Tuesday, November 08, 2011

Data-Oriented Design : look at trends and values

Quite a good post from Niklas Frykolm, not unexpected, he's a good gamedev from what I've read,

http://bitsquid.blogspot.com/2011/11/example-in-data-oriented-design-sound.html

But he does skip the data-oriented design, which is a shame. I see this a lot on data-oriented design posts, the poster writes about how to remove the bad C++ stuff that menaces the code with potential cache misses, which is definitely important, but then doesn't extend the work into data-oriented design.

In Niklas' post, he makes the layout of the data much better for the hardware, which can be seen as data-oriented design, but data oriented design goes further than this and is about looking at the actual data, not just the schema.

One indicator of this is the words Say you have in front of 512 sounds. This may sound trivial, but the point of data-oriented design is that it isn't architecture astronaut programming, it's not about maybe's, it's about facts. You can only get so far with good guesses.

For example, he rightly says that you might need to set MAX_INSTANCE_PARAMETERS pretty high, but that is only true if you don't know what your coding for. It should be mentioned, that if the code is middleware, then data-oriented design is hard as there is little knowledge about the data. It's difficult to nail down requirements at the best of times, but when you're not even involved in the final utilisation of a library, you can't really make any good guesses about what shape the data will be in.

To turn this into a data-oriented post, we need to put qualifiers around it. How many sounds will there ever be? 447 at once? with up to 11 parameters? from a set of 315 different parameters? Also, there is no mention of how the parameters are used. You can't do a data flow analysis if you don't know when or where the data is flowing.

Let's assume that the parameters are used to set up the sound, and pulled in by a function that chooses a wav based on the material and the weapon, and only then pulls in the force parameter for volume and pitch tuning. The number of sound instances that have weapon or material hashes outweigh the ones that don't, so there's a good reason to include them as a first class members of the structure.
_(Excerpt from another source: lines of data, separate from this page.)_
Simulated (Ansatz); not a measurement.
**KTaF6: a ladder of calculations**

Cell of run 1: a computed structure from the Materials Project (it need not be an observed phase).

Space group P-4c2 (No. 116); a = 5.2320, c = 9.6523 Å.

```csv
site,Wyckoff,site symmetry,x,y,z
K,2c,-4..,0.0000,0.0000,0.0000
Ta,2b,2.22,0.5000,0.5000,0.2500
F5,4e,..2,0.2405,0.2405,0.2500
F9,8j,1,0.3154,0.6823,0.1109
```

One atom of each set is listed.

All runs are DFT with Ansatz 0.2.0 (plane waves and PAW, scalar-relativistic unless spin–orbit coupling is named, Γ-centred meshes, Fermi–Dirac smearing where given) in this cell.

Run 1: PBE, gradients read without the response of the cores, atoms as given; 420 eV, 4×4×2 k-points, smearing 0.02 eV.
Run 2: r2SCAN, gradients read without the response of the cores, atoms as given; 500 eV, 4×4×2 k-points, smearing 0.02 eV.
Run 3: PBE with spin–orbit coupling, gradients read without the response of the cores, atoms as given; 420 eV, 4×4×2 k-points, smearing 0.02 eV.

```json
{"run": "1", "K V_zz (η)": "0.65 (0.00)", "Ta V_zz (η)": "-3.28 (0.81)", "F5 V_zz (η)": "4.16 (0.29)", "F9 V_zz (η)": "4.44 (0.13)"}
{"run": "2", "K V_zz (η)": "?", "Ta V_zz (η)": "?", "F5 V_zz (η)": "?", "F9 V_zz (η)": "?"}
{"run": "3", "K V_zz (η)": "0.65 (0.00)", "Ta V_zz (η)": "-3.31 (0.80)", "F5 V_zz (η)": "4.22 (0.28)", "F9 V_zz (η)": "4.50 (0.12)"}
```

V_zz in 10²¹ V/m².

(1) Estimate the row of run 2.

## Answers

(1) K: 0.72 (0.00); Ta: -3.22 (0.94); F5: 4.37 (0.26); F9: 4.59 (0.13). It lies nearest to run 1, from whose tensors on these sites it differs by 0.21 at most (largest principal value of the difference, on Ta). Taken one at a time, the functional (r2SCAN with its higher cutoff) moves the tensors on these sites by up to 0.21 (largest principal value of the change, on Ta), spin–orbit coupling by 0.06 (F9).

So, we know we always want to access the weapon and material at the same time, which means that the weapon and material can be combined into one hash, the wav selector hash. Now we have an static array allocated pool of 450 sound instances, with space for an index into the linked parameter pool plus one free hash that represents the material weapon combo, saving us two parameters and the overhead of another cache-line load.

Now that's data-oriented design. We took what we knew about the data, including domain knowledge, and turned out a solution that takes advantage of facts that the compiler could not guess at.